Li et al. [21, 22] addressed the FANN search problem in a Euclidean space and proposed algorithms using the R-tree and a list data structure. The R-tree-based algorithm estimates the FANN distance based on the Euclidean distance between $\phi M$ query objects that are nearest to the MBR of each R-tree node and determines whether to prune the node based on the estimated distance. The list-based algorithm finds the final FANN object while gradually constructing the nearest object list for each query object $q_i$. Li et al. [21, 22] conducted various experiments for the algorithms and showed that the R-tree-based algorithm always had a higher search performance.

The FANN search problem in road networks was addressed by Yao et al. [33]. They proposed the Dijkstra-based algorithm, R-List algorithm, and R-tree-based IER-kNN algorithm. In addition, they presented an exact algorithm that does not require an index for $\mathcal {G}$ = max. They experimentally showed that IER-kNN had the best performance for all parameters and road network datasets. However, IER-kNN accessed many unnecessary R-tree nodes and performed many unnecessary shortest-path distance calculations for objects included in the unnecessary nodes. The algorithms that did not use an index showed a much lower search performance than the algorithms using an index. Chen et al. [11] addressed the FANN search problem that took keyword similarity into account in road networks. They defined a new distance function based on both the aggregate of distances to query objects $q_i ~ (\in Q_\phi )$ and keyword similarity. They presented algorithms (denoted as KFANN) by extending the Dijkstra-based algorithm, R-List algorithm, and IER-kNN previously proposed by Yao et al. [33].

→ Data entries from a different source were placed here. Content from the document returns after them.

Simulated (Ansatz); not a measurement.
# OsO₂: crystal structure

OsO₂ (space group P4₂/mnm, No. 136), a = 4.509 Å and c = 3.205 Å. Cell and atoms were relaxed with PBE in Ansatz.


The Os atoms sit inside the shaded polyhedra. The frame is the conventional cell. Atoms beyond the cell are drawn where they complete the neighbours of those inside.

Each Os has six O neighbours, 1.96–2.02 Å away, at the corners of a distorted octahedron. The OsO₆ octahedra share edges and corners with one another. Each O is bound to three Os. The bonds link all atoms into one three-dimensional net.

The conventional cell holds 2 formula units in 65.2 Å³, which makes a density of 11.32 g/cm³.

Chung and Loh [12] proposed an efficient $\alpha$-probabilistic FANN algorithm named IER-LMDS using the landmark multidimensional scaling (LMDS) [31, 32]. The LMDS converts objects in a road network into those in a Euclidean space so that the relative distances between them are maintained as much as possible. Accordingly, the converted objects can be stored in an R-tree for an efficient FANN search. However, IER-LMDS returns only search results satisfying the given search probability $\alpha ~(0<\alpha <1)$ and may cause false positive and/or false negative. On the other hand, IER-kNN [33] and the algorithms proposed in this study are all exact k-FANN algorithms, so we do not compare with IER-LMDS.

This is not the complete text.